Dane County judge voids redistricting contract with Republicans and their lawyers

Patrick Marley
Milwaukee Journal Sentinel

MADISON - A Dane County judge voided two contracts Thursday between Republican legislators and their redistricting lawyers.      

Dane County Circuit Judge Stephen Ehlke ruled Wisconsin Republican leaders didn't have the power to hire two law firms to help them with expected litigation over congressional and legislative maps they must draw before next year's elections. 

States must draw new maps every 10 years based on population changes detected by the U.S. Census Bureau. Those maps can give one political party an advantage over the other.

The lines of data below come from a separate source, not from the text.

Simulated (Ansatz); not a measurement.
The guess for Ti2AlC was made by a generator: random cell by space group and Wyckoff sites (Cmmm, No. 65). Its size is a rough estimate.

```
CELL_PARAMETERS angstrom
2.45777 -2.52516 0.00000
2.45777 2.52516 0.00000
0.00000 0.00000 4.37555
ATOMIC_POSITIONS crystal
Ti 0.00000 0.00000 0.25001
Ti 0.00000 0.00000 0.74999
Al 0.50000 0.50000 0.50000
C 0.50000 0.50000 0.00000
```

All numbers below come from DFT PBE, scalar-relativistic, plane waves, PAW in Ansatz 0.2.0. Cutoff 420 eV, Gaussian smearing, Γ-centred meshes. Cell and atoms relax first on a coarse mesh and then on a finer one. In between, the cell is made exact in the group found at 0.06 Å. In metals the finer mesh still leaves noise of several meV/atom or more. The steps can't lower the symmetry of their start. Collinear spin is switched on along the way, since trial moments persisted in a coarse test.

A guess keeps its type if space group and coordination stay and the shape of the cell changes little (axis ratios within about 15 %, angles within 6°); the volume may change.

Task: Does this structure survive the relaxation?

Republicans who control the Wisconsin Legislature expect Democratic Gov. Tony Evers to veto whatever maps they draw. That will leave it to courts to decide what the maps should look like.

In anticipation of that, they hired lawyers in recent months and planned to pay them $1 million or more in taxpayer money this year. 

But Ehlke found the leaders didn't have the power to hire the attorneys and canceled their contracts with them. 

Assembly Speaker Robin Vos of Rochester said he would ask a higher court to overturn the decision. 

"It’s certainly no surprise that a Dane County judge gave liberal activists a favorable ruling in this case. We will appeal the decision and move forward," Vos said in a statement.

That drew a rebuke from Lester Pines, the attorney who represents the four Madison teachers who brought the lawsuit last month.

"Whenever authoritarians like Robin Vos, who regularly misuse their authority and mislead the public, are held to account by a court, they attack the judge," Pines said. 

In 2019, Republican lawmakers passed wide-ranging lame-duck laws to limit the powers of Evers and Democratic Attorney Josh Kaul.

Those laws made it easier for the Legislature to hire attorneys, but Ehlke found that power applies only when litigation has already been filed — and not when lawmakers simply expect they will be sued, as is the case with redistricting.

"Under the plain terms of the statute the defendants did not have authority to enter into the two contracts at issue in this case," Ehlke wrote.

Under one contract, Vos and Senate Majority Leader Devin LeMahieu of Oostburg agreed to have the state pay as much as $965,000 for the services of attorney Adam Mortara and Consovoy McCarthy, the boutique law firm that has represented former President Donald Trump and the Republican National Committee. 

As part of that arrangement, the state began paying $30,000 a month starting in January to cover pre-litigation consulting. The monthly fee was to jump to $200,000 in July or when a redistricting lawsuit is filed, whichever comes first. 

Under the second contract, Vos and LeMahieu agreed to pay $375 an hour to former Deputy Attorney General Kevin St. John at the Madison firm Bell Giftos St. John. 

It's unclear if taxpayers will be reimbursed for the payments that have already been made to the lawyers. Ehlke's decision didn't address that issue. 

Evers has not hired attorneys for redistricting. Last year he established a commission to draw nonpartisan maps.

Republicans have said they don't trust that those maps will be nonpartisan and plan to draw their own.

Republicans controlled all of state government during the last round of redistricting and used that authority to draw maps that greatly benefited them over the last decade. They hired attorneys early on to help them draw maps in secret. 

Years of litigation followed, but the courts upheld most of those maps.

A panel of judges changed the lines of two Assembly districts on Milwaukee's south side after finding they violated the rights of Hispanic voters. The remaining maps were allowed to stand. 

Pines, the attorney who brought the case over hiring attorneys this year, said he hoped to prevent Republicans from again using a secretive process to draw the new maps. 

"They got away with it in 2011 and they're not going to get away with it this time," he said. 

Higher courts will have the final say on whether lawmakers can put their contracts with the attorneys back in place.